The Paris Museum of Eroticism auctions nearly a half of a million dollars worth of art before permanently closing its doors.
Tourists walk past empty waiting lines as the Louvre Museum is closed due to the rising Seine River in Paris, France, after days of almost non-stop rain caused flooding in the country on June 3, 2016. REUTERS/John Schults

Paris’ most risqué museum, the Paris Museum of Eroticism, officially closed its doors for good Sunday. However, many of the most coveted sensual sculptures, paintings and pictures that were once housed in the museum found new homes after an auction sold off almost a half a million euros, or over $550,000 USD, worth of art, according to reports. More than 2,000 artworks that belonged to the museum were auctioned off by La Maison Cornette de Saint Cyr.

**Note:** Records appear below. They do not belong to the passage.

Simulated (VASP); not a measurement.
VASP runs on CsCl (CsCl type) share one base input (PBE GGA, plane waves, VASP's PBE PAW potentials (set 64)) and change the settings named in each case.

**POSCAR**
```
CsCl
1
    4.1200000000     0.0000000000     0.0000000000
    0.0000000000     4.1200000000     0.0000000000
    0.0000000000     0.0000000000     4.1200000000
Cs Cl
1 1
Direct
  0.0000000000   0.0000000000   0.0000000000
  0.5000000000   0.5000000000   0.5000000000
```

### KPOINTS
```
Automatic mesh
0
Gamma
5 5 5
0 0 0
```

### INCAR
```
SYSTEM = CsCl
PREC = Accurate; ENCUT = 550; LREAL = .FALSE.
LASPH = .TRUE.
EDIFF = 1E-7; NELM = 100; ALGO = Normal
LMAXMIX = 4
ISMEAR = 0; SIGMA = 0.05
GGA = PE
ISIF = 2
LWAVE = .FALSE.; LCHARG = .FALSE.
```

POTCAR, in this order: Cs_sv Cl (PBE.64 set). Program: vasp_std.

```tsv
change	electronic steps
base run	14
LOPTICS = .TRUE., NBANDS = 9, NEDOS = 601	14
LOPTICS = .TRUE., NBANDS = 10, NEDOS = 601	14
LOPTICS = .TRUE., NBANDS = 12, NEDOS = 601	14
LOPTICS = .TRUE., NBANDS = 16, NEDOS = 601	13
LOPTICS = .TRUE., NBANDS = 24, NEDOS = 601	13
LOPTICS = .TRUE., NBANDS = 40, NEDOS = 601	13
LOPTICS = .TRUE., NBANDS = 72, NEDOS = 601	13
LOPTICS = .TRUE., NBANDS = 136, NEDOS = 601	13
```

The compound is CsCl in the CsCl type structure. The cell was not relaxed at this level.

The museum, which was located down the street from Paris’ famous Moulin Rouge cabaret in Pigalle, was founded by Jo Khalifa and former porn star Alain Plumey 18 years ago. Many of the museum’s most notable pieces were collected from formerly legal brothels around France, which were forced to close after World War II. Some of the pieces also came from various countries throughout Asia, including an 18th-century marble plaque of Vishnu, a Hindi god, which was reportedly recovered from an Indian tantric temple.

The kinky museum housed many interesting and highly sexual artworks, including Alex Varenne’s "Les seins de Mona Lisa" (Mona Lisa’s Breasts), which auctioned for almost $15,000. Although Salvador Dali’s famous 1954 painting titled, "Young Virgin Auto-Sodomized by the Horns of Her Own Chastity," was initially expected to be sold for about $2,000 - $3,000, the artwork, which was once housed in the Playboy Mansion London house, sold for over $22,000.

Along with life-sized penis-sculptures by Alain Rose and South American objects representing the female genitalia, the museum also featured drawings by Charlie Hebdo’s Georges Wolinski, a renowned cartoonist who was killed during the terrorist attack on the newspaper’s office in January 2015.

Khalifa and Plumey blamed rising rent prices caused by gentrification of the neighborhood and decreasing tourism to the museum as the main reasons Paris Museum of Eroticism had to close. Paris has seen quite a drop in tourism in recent years – about 13 percent – which has caused the city to lose more than $7 million in tourism revenue since 2015, according to a BBC News report released in August.